General notes
====================

Oozie-installer is a utility allowing building, uploading and running oozie workflows. In practice, it creates a `*.tar.gz` package that contains resouces that define a workflow and some helper scripts. See the `icm-iis-core-examples` project for examples of usage.

This module is automatically executed when running: 

`mvn package -Poozie-package -Dworkflow.source.dir=classpath/to/parent/directory/of/oozie_app` 

on module having set:

	<parent>
    		<groupId>eu.dnetlib</groupId>
	        <artifactId>icm-iis-parent-container</artifactId>
            <version>0.0.1-SNAPSHOT</version>
	</parent>

in `pom.xml` file. `oozie-package` profile initializes oozie workflow packaging, `workflow.source.dir` property points to a workflow (notice: this is not a relative path but a classpath to directory). 
 
The outcome of this packaging is `oozie-package.tar.gz` file containing inside all the resources required to run Oozie workflow:

- jar packages
- workflow definitions
- job properties
- maintenance scripts

Required properties
====================

In order to include proper workflow within package, `workflow.source.dir` property has to be set. It could be provided by setting `-Dworkflow.source.dir=some/job/dir` maven parameter.
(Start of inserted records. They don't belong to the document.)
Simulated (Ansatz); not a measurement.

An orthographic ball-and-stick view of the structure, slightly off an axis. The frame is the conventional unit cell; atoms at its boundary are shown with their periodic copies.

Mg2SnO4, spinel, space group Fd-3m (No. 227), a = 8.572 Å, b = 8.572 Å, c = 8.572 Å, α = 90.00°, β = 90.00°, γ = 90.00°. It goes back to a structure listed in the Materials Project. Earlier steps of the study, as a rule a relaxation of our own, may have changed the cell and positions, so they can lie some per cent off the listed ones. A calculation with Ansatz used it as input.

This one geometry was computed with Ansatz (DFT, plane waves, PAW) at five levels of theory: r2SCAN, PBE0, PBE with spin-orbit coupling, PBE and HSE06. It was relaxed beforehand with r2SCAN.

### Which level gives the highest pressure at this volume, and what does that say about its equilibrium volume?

Other placeholders used in shell scripts (`*.sh`) along with default values in `pom.xml` file:

	property name		| default value
	---------------------------------------------------
	iis.hadoop.frontend.host.name	| localhost
	iis.hadoop.master.host.name	| localhost
	iis.hadoop.frontend.user.name	| ${user.name} which maven property holding current user name
	iis.hadoop.frontend.home.dir	| /mnt/tmp
	sandboxName			| generated by dedicated plugin, based on `workflow.source.dir`
	sandboxDir			| /user/${iis.hadoop.frontend.user.name}/${sandboxName}
	workingDir			| ${sandboxDir}/working_dir
	oozieAppDir			| oozie_app
	oozieServiceLoc			| http://${iis.hadoop.master.host.name}:11000/oozie
	
this list can be supplemented with job.properties default values defined in `pom.xml` file:

	property name		| default value
	---------------------------------------------------
	nameNode			| hdfs://${iis.hadoop.master.host.name}:8020
	jobTracker			| ${iis.hadoop.master.host.name}:8021
	queueName			| default

All values will be overriden with the ones from `job.properties` and eventually `job-override.properties` stored in module's main folder. Values can be also provided as maven command line -D arguments.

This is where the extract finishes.